Many entertainment industry observers love to focus on simple pawns, one move at a time. Disney, on the other hand, is playing multidimensional chess not only across films, but also across decades.
So if you're overly consumed with how a big picture like Disney/Marvel's Captain America: Civil War opens, and whether that's a fitting metric to try to measure "superhero fatigue" vs. audience enthusiasm, you're missing the true big picture, which is this:
Disney is thinking so far beyond sequels first with its Marvel Cinematic Universe, next with its Star Wars galaxies that it is now fully, successfully engaging viewers across interlocking narratives.
Each time a film like Civil War can land with audiences building upon and/or introducing a dozen key characters the universe can move not just linearly, but also multilaterally.
That also means that Marvel unlike other studios with superhero properties has moved well beyond caring about the relative success of any single film. This is a latticework of storytelling that only gets stronger as it branches out.
"That's what I think is so fascinating about where we are now in the Marvel Universe," Joe Russo, co-director (with brother Anthony) of the two most recent Captain America films, tells The Washington Post. "I think we're reaching uncharted territory in regards to serialisation.

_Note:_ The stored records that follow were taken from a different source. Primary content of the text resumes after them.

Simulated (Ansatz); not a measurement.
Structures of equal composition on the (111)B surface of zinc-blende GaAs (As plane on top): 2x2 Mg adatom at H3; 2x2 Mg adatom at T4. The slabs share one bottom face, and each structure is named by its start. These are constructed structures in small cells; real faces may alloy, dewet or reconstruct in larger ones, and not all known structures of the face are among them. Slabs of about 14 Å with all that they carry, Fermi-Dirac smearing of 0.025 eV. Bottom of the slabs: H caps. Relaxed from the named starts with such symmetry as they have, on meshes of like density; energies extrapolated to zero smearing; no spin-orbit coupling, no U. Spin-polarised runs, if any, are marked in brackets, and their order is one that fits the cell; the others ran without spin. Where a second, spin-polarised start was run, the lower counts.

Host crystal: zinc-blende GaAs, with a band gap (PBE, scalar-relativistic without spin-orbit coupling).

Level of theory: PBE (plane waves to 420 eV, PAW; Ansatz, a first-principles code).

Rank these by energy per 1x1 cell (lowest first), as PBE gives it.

"Of course we've seen sequelised movies since (at least) the early 1980s," continues Russo, referring to the era that saw the progression of such mega-franchises as Star Wars, Star Trek, Rocky and Jaws. "What we haven't seen (before) is a bunch of really healthy franchises interweaving into one unified narrative."
And in such an unprecedented cinematic game of 3-D chess, the filmmakers are looking not only at the diagonal moves, but also moves across multiple boards at once.
"We understood movies to be closed-end (two-hour) experiences for a hundred years, right?" Russo tells The Post. "Granted, there is sequelisation, but it's very linear thinking.
What Marvel is doing is making it a dimensionalising of storytelling in a way. There's something very adventurous about that."
And the creative benefits to that, simply film to film, are manifold.
"That allows us to skip a lot of backstory and get into the meat of the character and deal with them in a way that, frankly, you can't do in other movies," Russo says, "because you're spending an hour in those films telling us who those characters are. And then you're spending an hour dealing with the problem.
"We can spend more time now allowing the audience to absorb the character relationships and sit in them and swim in them in a way that other movies don't allow," he continues. "I think that's really compelling. And I think that's what attracts us to Marvel, is that it's a new model of storytelling.
The current Marvel Cinematic Universe was truly launched with 2008's Iron Man, which soon attracted Disney's interest and its $4-billion buy of Marvel characters a purchase that now looks like a relative steal, though the films have depended on Disney's own savvy, too.
The creative and commercial synergy has allowed for Marvel films to be planned and scheduled many years out.
Next up for the Russo brothers, as directors, is the two-part Avengers: Infinity War endeavor.
"The Infinity movies are going to be a culmination of the most complex, insane amount of characters in this really, really complicated mosaic that we get to play with over two films ...," Russo says.
"We're trying to find templates for if to inspire us," he notes. "The only thing we can point to are Robert Altman movies, dealing with really multiperspective storytelling. And that's exciting, because you're pioneering a different mode of storytelling."